And the idea with serverless and all the services that went through together, is that they all work on those three aspects of TCO. So, when you look at the serverless deal at the end and all the services, you have to look though and think that they help you on the TCO itself. But then my question was, and it's the same for the first article about the particular architecture, when I first saw it, it was complicated, it's a new world, it's still a new world even though it's five years.

And to understand what's serverless architecture and then is it really cheaper, how do I make sure that it's ... how do I understand that it's really cheaper. There are some examples, there are some calculators, there are some articles talking about TCO, some great ones, there are some studies or use cases. But still I was missing something, so I wanted to work on that. That's why I worked on the calculator.

Jeremy: Right. So, I want to get to the calculator in a second, but I do want to clarify a couple of things too, because I think what you see typically when companies try to build out their own component, right, let's say they want to build their own security or authentication component. Part of the problem with building any system that is your own, something that is not unique to your company, and as we always say undifferentiated heavy lifting, right, it doesn't add business value to you for you to own your own authentication system.

The problem with building something like that on your own is not only the development time that it takes, if I can turn on Cognito or even Off Zero or something like that and I can immediately have secure logins and password reset flows and multi-factor authentication, all this stuff's built in for me, and it might take me, I don't know, maybe a half a day to read the documentation and set that up, maybe it takes a day. But it might take me weeks and weeks and weeks of development time to build that myself. Then here's the problem, let's say the person who built that, the lead architect, that person leaves and he or she goes to some other company and now your other devs have to be the ones to maintain a system that they don't necessarily understand fully.

Which means ... what always happens when they do that? Someone wants to rewrite it, make changes or whatever and then you've got more development time, more maintenance costs, things like that. Whereas if you hire somebody who knows how to use Cognito or knows how to use Off Zero, then that's just done for you. Yeah, you have to learn how it integrates into your system, but most of that is becoming very standard. So, that's a thing that I think a lot of people don't necessarily factor in as well, is that that ongoing maintenance cost. It's also about having the people available that know that, to maintain it. Because you can spend a lot of time having somebody relearn something, trying to figure out what some developer did three years ago, and is now unreachable.

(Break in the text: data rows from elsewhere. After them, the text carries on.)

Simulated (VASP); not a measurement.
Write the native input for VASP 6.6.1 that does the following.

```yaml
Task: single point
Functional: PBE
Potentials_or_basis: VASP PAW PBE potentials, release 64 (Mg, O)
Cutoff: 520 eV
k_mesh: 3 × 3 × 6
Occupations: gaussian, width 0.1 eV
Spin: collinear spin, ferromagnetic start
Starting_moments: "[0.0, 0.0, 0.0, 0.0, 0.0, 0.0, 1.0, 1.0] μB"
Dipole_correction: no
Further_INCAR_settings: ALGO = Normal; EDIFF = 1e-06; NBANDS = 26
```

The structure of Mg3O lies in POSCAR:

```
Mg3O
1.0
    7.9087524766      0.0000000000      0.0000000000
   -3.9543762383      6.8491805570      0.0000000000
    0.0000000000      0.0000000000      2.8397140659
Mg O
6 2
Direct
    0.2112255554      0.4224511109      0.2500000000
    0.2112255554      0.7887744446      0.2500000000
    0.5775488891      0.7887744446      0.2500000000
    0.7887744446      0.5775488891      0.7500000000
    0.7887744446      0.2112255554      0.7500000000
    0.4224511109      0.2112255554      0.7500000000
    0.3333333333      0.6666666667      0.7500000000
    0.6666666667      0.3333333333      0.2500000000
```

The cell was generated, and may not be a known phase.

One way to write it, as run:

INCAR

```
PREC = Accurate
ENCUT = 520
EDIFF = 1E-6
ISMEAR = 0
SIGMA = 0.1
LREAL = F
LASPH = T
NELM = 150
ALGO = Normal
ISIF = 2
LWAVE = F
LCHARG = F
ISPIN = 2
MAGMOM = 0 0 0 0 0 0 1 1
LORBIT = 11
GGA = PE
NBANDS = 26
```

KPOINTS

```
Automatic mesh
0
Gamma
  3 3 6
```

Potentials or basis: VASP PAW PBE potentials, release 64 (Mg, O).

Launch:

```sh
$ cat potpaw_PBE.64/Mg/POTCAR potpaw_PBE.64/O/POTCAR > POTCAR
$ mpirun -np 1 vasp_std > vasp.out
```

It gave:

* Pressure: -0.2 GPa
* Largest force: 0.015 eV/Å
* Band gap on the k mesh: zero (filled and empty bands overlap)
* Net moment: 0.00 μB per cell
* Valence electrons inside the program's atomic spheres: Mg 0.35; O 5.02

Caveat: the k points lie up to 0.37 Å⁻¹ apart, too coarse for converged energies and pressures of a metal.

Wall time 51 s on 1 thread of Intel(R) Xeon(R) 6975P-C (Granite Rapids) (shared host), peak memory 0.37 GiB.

Xavier: Yeah, I couldn't say it better.

Jeremy: All right. So, we talked about TCO, which is great. So, let's get into this cost calculator, into the serverless cost calculator. So, you built this calculator, it's in Google Sheets right now, right, so you can just make a copy of it and you can do some of that stuff. I know you said maybe you'll do it as a web app or something like that, but I think Google Sheets actually is really nice, because you can go in, it's an easy interface. So, tell us about this serverless calculator, what's different between like the AWS calculator, that AWS has on their website?

Xavier: So, the AWS calculator itself is extremely powerful, but you have all the services, the 250 services, I don't know how many. You can find it in the video we were mentioning. So, it's crazy, you don't know where to look at. And the thing I wanted is ... my focus is to evangelize a little bit about the added value of serverless to really help people, that's what I did, simply. And I wanted to create something that could help people that don't have crazy, crazy expectations of serverless, to be able to access the potential cost of a serverless project for their use case. So, I needed to think about ... And the AWS cost calculator is like that, it's complicated, it's difficult, it's micro.

So, I wanted to build something like that, so I thought what can I do for that, what's going to make a difference. There was a lot of articles, there was a lot of videos, but which one do I set, which one do I fix and then I don't think about them anymore. And that's why as well I thought about writing, it was just the first step, I thought about writing what is a typical serverless architecture. Because I wanted to sell a fixed picture and starting to set some viables for the potential calculator coming behind. And which services, how do they communicate with each other, when are we using them and stuff like that? So, build this image of what a typical serverless architecture is.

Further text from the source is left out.